Let's get real, if you're popularizing an ideology through Twitch debates in between video game marathons, it's probably ephemeral. Now I'd obviously prefer this to more alt-right e-psychos, but nobody should be bragging as if social media trends are real world movement building. https://twitter.com/VaushV/status/1332156616334929923
I think all the flourishing of left ideas online have primarily been a consequence of Bernie Sanders running for 2016 and later for 2020. But, luckily, so have some real-world victories and shifts in popular thinking. And Bernie did well because conditions are poor for many!
Jordan Peterson has briefly been in the news again recently, I think his case is instructive. That dude was on top of the world for a year and now he's basically a nobody. Sure, he was in a coma, but it still shows the strength & longevity of his MASSIVE e-movement was nil.
In the final analysis, and please excuse my hypocrisy in calling myself an anarchist for these past six or seven years, the 5000 different sub-niches of socialist & liberal ideologies out here on social media are expressions of aesthetic & personality more than political markers.
Part of that is just because we live in a very political age & social media has a ton of young people on it, so the normal maturation process of teenagers trying out different ideas & identities takes the form of mass migrations between different radical political labels.

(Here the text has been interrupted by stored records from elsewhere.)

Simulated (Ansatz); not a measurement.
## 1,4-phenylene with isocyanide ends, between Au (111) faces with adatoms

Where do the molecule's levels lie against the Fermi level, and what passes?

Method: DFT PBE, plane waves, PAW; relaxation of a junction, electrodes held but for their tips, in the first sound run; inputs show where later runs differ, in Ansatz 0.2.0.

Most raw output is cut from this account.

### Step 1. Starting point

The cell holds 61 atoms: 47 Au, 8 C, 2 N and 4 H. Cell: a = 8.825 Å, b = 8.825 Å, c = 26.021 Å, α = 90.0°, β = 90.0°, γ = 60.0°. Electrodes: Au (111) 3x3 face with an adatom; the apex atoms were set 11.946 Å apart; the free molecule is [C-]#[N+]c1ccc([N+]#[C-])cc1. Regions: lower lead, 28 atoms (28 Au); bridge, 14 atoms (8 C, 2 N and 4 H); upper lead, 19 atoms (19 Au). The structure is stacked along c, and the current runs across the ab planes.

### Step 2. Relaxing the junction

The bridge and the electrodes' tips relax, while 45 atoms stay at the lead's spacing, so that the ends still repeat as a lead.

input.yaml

But I think the other part is that (being completely derivative here) we do live in an age of loneliness & justified discontent across a wide swath of the population, and people are looking for community, escapism, dreams, etc. So this generates all these different niche groups.
So to conclude it's not a bad thing by any means. It's just not particularly something I'm thrilled about. This online stuff is either shadows or mist: one without substance, re-enacting past struggles, the other consisting of millions of tiny separated particles acting alone.